It has recently come to light even some of the most recognisable institutions in the world (and space) are susceptible to the most basic cybersecurity challenges, namely asset visibility.

The Jet Propulsion Lab (JPL) at NASA was recently subject to a data breach due to an attack through a Raspberry Pi, wherein they lost 500MB of data, including files regarding restricted military and space technology.

An unknown device

One of the key issues at play here is that the Raspberry Pi was an unknown device within the NASA network, and had been within the network for 10 months. IT administrators weren’t aware of it and this vulnerability was exploited. Once inside, the malicious party was able to navigate the internal network by taking advantage of weak internal security controls that should have made it impossible to jump between different departmental systems. This prompted an audit which discovered yet more unknown devices. Here’s a brief summary from the report that highlights the key issue: 

JPL uses its Information Technology Security Database (ITSDB) to track and manage physical assets and applications on its network; however, we found the database inventory incomplete and inaccurate, placing at risk JPL’s ability to effectively monitor, report, and respond to security incidents. Moreover, reduced visibility into devices connected to its networks hinders JPL’s ability to properly secure those networks 

The problem of asset visibility is not exclusive to NASA, however. There are companies across the world with estates of great size and complexity, operating in a fragmented environment, that share this issue of unmanaged assets within their network. Some companies even have ‘known unknowns’, wherein security and IT teams will know there are assets within their network that lack detailed information or are missing from their inventory (though ignoring these can be attributed to a calculated risk appetite). 

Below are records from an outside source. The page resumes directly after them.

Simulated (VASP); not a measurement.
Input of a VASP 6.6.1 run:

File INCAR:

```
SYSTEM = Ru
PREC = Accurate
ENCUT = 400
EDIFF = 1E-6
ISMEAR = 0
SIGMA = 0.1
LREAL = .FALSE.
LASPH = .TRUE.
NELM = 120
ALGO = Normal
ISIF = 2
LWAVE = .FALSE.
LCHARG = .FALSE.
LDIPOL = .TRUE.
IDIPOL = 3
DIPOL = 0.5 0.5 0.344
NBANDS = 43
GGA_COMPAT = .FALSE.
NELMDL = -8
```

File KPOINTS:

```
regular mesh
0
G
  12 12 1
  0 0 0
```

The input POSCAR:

It is a common problem with companies that have thousands upon thousands of assets, whether they are computers, laptops, serverseven going beyond devices to applications, databases, and people. This is becoming even more difficult with the increasing prominence of IoT. Without having knowledge of all devices within the network, there are many open attack vectors. 

A Panaseer study found that lack of visibility on technical assets and security controls deployment leaves security teams in the dark. It is difficult to understand and improve the cybersecurity posture of an organisation against the cyber threat landscapes. The report also found that 89% of large enterprises have concerns based on lack of visibility and insight into trusted data and that IoT featured as the area with the worst asset visibility.

What’s the answer?

Large organisations, including NASA, need to strengthen their security fundamentals. It is essential to get good asset visibility: knowing what assets your organisation is defending and then ask your security team key questions. How well controlled are they? Are these controls performing within policy?

If the answer to these is ‘I don’t know’, then you have a fundamental cybersecurity problem. In the case of JPL, it looks like they were not able to confidently answer any of these questions, which leads to massive gaps in security coverage.  

Audits such as that published by NASA are effective in exposing some of these gaps and highlighting key areas of improvement. Their report recommends an annual review – but is one point-in-time snapshot per year an effective way to improve cybersecurity posture? 

The compromised system was undetected for 10 months – annual snapshots could well be too little too late. 

When it comes to security controls, timeliness is next to godliness.  

The answer is to get a holistic, real-time view of cybersecurity posture – automating data unification to monitor controls and measure their performance continuously will pave the way for improved visibility. Large companies like NASA will benefit greatly from timely visibility, which will allow more effective decisions to be made on remediation, and ultimately push the cybersecurity culture from reactive to proactive. So Continuous Controls Monitoring becomes an invaluable tool.